Historic Places in South Jersey
Historic Places in South Jersey - Places to Go and Things to Do
A discussion of things to do and places to go, with the purposeof sharing, and encouraging exploration of South Jersey.
Tuesday, August 31, 2021
Germany after World War II - a tv show review
First, let me desribe Trudy to you, because I feel I must. She was about five feet two, and yes, she had eyes of blue, and medium length straight platinum hair. She spoke with a hoarse low voice, possibly from smoking, and she was about mid thirties. She was my only friend when I lived in Germany rom 1967 yo 1969. After 1969, my then husband was discharged from the US Army and we lived on the road in an Volkswagon Van for a year traveling around 38 different countries.

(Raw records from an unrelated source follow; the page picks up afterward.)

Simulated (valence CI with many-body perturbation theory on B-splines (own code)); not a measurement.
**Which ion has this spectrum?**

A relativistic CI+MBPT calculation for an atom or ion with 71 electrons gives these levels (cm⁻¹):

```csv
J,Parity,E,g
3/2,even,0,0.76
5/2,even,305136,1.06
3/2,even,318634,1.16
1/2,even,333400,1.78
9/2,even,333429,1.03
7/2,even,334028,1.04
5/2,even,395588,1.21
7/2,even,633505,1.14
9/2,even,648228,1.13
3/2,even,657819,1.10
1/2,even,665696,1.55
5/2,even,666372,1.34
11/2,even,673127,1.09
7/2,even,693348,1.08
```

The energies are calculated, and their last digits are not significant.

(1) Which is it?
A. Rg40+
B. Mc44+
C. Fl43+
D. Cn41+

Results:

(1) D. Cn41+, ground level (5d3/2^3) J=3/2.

When I first got to Germany, we lived in a tiny third floor apartment with slanted atttic stye ceilings. It was very cosy and comfortably furnished. Th army post was all filled up with the soldiers returning from Vietnam or on their way there an officers of Wharton Barracks were given the option of living "on the economy" which meant in a local town, Heilbronn, in a civilian apartment.
Trudy lived across the courtyard from me in a 2nd floor apartment with three toddlers. Her means of living as I soon gathered, was as a 'temporary' wife to an American soldier. They would get to live a comfortable life with a wife and family in a local apartment, and Trudy would get her rent paid and child support and PX groceries. I would visit her regularly and we would smoke and chat and she would regale me with her tales of romance and manipulation. For example, once when she needed (or wanted) new furniture, she told her live-in American soldier boyfriend that she was pregnnt and needed seeral hudnred dollars for an abortion. He paid the money, no questions asked and she bought new furniture with it. When one soldier shipped back hoe, she would get 'dolled up' and go to town and attract another. When I knew her, her live-in was a 19 year old boy from Texas. He was crazy about her. And indeed she was a hugely charming and entertaining woman. Eventually, she married him and he took her back to Texas with him, along with her toddlers.
We never ever spoke about the second world war, Trudy and I. We tlked about her boyfriends and her children and her romantic adventures. I was so young and inexperienced that I didn't think anything at all of the new construction of our apartment complex, a aguely Roman style series of concrete structures around a garden center where oldeer women who had known scarcity and hunger, worked every day on their life-giving vegetable pathces. I never thought when I looked at them at the time, that they had lived through the total destruction of their town through artillery bombardment. and street by street, house by house gunfire. Their town had been a Nazi stronghold History wa nowhere in my mind at that time. I was learning how to cook, newly married, and just took things as I found them, no questions asked.
Many years later however, I became very interested and read a book about the Battle of Heilbronn which opened up many questions in my mind about those yers directly after the end of the war when everything was destroyed but the common German civilian population still had to find a way to stay alive. I realized after searching that there was scarcely anything written or filmed about that time. Plenty on the concentration camps, plenty on the battles nd the allied invasion, but almost nothing on the aftermath and how the people who were left alive managed. There was one fine film, The Marriage of Maria Braun, which had a great influence on me and was a mgnificent film depicting the complexities of life for a woman in that aftermath.
Recently I found, to my delight, there is a PBS tv series called "Our Miracle Years" about three sisters, the daughters of an iron magnate and their struggle to make lives for themselves in the debris of the world they have grown up into, and the death of their father. It is beautifully filmed and well acted and if you have amazon prime and pbs you should watch it. This August, of course was the 75th anniversary of the end of the war as I know well since I was born in 1945 - a war baby, to my Philadelphia navy yard worker mother and my US Navy sailor father. Sometimes I feel a great camera light in my soul and as though a film strip were running through me with the vivid, colorful, and entirely rich and plentiful life of the post war years for people like my family - a car, a television, a house, a new house, a big brick barbeque grill in the yard, five children born to happy, deeply in love parents who were bathed in the glow of prosperity and vigor and post World War II boom time. At the same time that it feels like a bright light it eels like a weight, a weight of memory and of years and of love.